Having a coach can help you develop and improve. The difficulty is selecting the right one.
Most executives and business leaders understand the value of having a coach and how coaches can help accelerate change and boost performance. Over the years, I’ve used many different coaches in various areas of my life including sports, physical training, professional development, leadership, business, even my personal relationships.
I’ve learned that there are many types of coaches each with their own style and approach. And choosing the right one can be a difficult and confusing process. If you’re looking for a coach, one of the first things to understand is the types of coaches that are out there and the types of things they focus on with their clients.
Before you start meeting and interviewing specific coaches, it’s a good idea to figure out what type of coach you need and make sure the people you speak to focus on that type of work.
1. Personal Coach
If you’re struggling with work/life balance or how things in your personal life are affecting your professional performance, consider a personal coach. These coaches are more general and can help with an array of personal and professional challenges and situations. If you’re really unsure where you need help, I have found these are a good place to start.
2. Accountability Coach
Do you create great plans, but put off starting or meeting your deadlines? An accountability coach can be a great option. These coaches focus on setting clear goals and commitments, and they help troubleshoot both the logical and emotional challenges that get in people’s way.
3. Career Coach
If you’re looking to map out their career path or are struggling with a decision around a career change, these coaches can help you get clear on long-term goals and possible professional paths. They will help with creating options and evaluating potential positions. For those who need structure, they can provide plans and accountability as well.
4. Executive Coach
As you move up the ladder, your focus needs to shift from “doing the work” to organizing projects and teams and making harder and harder decisions. Executive coaches work with senior folks on everything from communication to critical thinking to personal productivity.

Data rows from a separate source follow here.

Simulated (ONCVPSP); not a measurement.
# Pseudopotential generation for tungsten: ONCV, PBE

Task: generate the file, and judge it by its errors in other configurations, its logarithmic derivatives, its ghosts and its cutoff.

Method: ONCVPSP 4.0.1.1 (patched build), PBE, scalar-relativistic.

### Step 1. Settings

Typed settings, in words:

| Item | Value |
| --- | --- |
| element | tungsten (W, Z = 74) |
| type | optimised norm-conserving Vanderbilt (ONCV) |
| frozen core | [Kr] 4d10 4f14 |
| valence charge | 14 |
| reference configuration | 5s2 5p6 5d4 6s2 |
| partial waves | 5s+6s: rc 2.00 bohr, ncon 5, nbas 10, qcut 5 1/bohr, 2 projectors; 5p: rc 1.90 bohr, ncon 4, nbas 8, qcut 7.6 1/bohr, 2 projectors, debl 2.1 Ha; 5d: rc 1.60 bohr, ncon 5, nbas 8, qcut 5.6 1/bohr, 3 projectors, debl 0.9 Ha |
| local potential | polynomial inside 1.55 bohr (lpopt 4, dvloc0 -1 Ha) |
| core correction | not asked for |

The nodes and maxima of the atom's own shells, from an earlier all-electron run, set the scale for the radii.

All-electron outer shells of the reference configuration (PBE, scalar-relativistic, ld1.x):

Executive coaches are a great choice If you’re stepping into a new, more demanding role or taking a position at a new company. They can give you a higher perspective, help you prioritize, and develop new strategies.
5. Leadership Coach
Once you reach the highest level of management, the focus shifts from directing people and projects to developing the strategy and setting organizational priorities. It’s not an easy transition to make. And it’s one which few people can easily make successful.
A leadership coach helps executives make the move to “leading teams of leaders” and focusing on long-term planning and strategy. Many of the most successful CEOs have leadership coaches who are close and trusted partners. For some great insights into leadership coaching, read the story of Bill Campbell in Trillion Dollar Coach.
6. Strategic Coach
For a leader or team who is charged with developing a company or a department business strategy, there are many challenges. Strategy is hard and having a coach who specializes in facilitating the process of defining customer focus, analyzing market needs, and developing strategic plans can help structure and accelerate the work. These coaches are experts at helping leadership teams not only create an effective plan but also communicate and implement that plan throughout the organization.
7. Team Coach
The vast majority of business work today requires solid teamwork. Unfortunately, developing a high-performance team is not always a natural or easy thing to do. Team coaches focus on helping define a team’s purpose, set goals, clarify roles and responsibilities, and work through interpersonal dynamics that inevitably come up when groups of people are working together in high-pressure situations.
8. Specialty Coaches
There are many coaches who specialize in specific areas. Everything from business partnerships, to multigenerational business, to conflict resolution situations. If you have a specific challenge or are in a unique situation, finding a coach with experience in that situations can be highly effective.
Once you’ve figured out the type of coach you need, you can then focus on style and personal fit. While you’re not looking for a friend, it’s important to find someone who shares your core values and has a common perspective if you want to build trust and rapport.
In the end, you need a coach that is familiar with your situation and challenges, but also one you are willing to open up to and dig into your issues and challenges with. You need have the difficult conversations if you want to address to root issues that are holding back you and your team.